Parabolas have a unique feature called the vertex, which is the highest or lowest point on the curve. The x-coordinate of the vertex can be found at \(x = -\frac{b}{2a}\). Parabolas are also symmetrical around a vertical line passing through the vertex, known as the axis of symmetry. Understanding how a parabola behaves is crucial when graphing quadratic functions or solving problems related to them.
In the given exercise, the function \(y = ax^2 + bx + c\) forms a parabola that passes through certain points and has specific tangency conditions, which allows us to solve for the coefficients \(a\), \(b\), and \(c\).

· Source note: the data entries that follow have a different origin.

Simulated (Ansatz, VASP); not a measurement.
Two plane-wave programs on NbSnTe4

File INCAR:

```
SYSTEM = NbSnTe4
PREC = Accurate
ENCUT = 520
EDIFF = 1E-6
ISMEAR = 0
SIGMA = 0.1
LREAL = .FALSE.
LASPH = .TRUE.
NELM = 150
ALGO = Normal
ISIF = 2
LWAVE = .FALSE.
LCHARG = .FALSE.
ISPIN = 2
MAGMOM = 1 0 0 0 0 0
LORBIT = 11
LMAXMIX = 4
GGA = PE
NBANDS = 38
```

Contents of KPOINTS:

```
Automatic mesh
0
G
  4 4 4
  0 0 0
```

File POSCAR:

A tangent line is a straight line that touches a curve at only one point without crossing it at that location. This special point is called the point of tangency. At this point, the tangent line has the same slope as the curve. This means it represents the instantaneous rate of change of the curve at that exact spot.
In the context of our problem, the line \(y = x\) acts as a tangent to the parabola \(y = ax^2 + bx + c\) at the origin \((0,0)\). Therefore, the parabola and the line not only intersect at this point but also share the same slope there. Understanding the concept of a tangent line helps solve problems involving curves and linear approximations.
Tangents are crucial in calculus and geometry as they help in understanding how curves behave at specific points and how they can be approximated by using lines.

The derivative is a fundamental concept in calculus that measures how a function changes as its input changes. In simpler terms, you can think of it as the slope of the tangent line to the curve at any given point. For a quadratic function \(y = ax^2 + bx + c\), its derivative is \(y' = 2ax + b\). This equation gives us the slope of the curve at any point \(x\).
Calculating the derivative of a function allows us to find where the slope is zero (maximum or minimum points) or where the slope matches that of a tangent line. This is particularly useful in optimization problems and physics. In our example, when the curve \(y = ax^2 + bx + c\) is tangent to the line \(y = x\) at the origin, their slopes must be equal at \(x = 0\). By substituting into the derivative formula, we found \(b = 1\), which matched the slope of \(y = x\), demonstrating the power of applying derivatives to real-world problems.

Slope is a measure of the steepness or incline of a line. It can be described as the ratio of the vertical change to the horizontal change between two points. In mathematics, it's often represented by the letter \(m\). For straight lines, the slope remains constant, but for curves, the slope changes at every point.
The slope of a line can be calculated using the formula \(m = \frac{\Delta y}{\Delta x}\), where \(\Delta y\) represents the change in \(y\) and \(\Delta x\) represents the change in \(x\). For the linear function \(y = x\), the slope is 1, meaning the line rises one unit vertically for each unit it moves horizontally.
Understanding slope is crucial when dealing with tangents on curves, as it shows how the function behaves locally. In the problem, when the parabola \(y = ax^2 + bx + c\) is tangent to the line \(y = x\), their slopes at the point of tangency (the origin) must be equal. This gave us one of the key conditions (\(b=1\)) to solve for the unknowns in the parabola equation.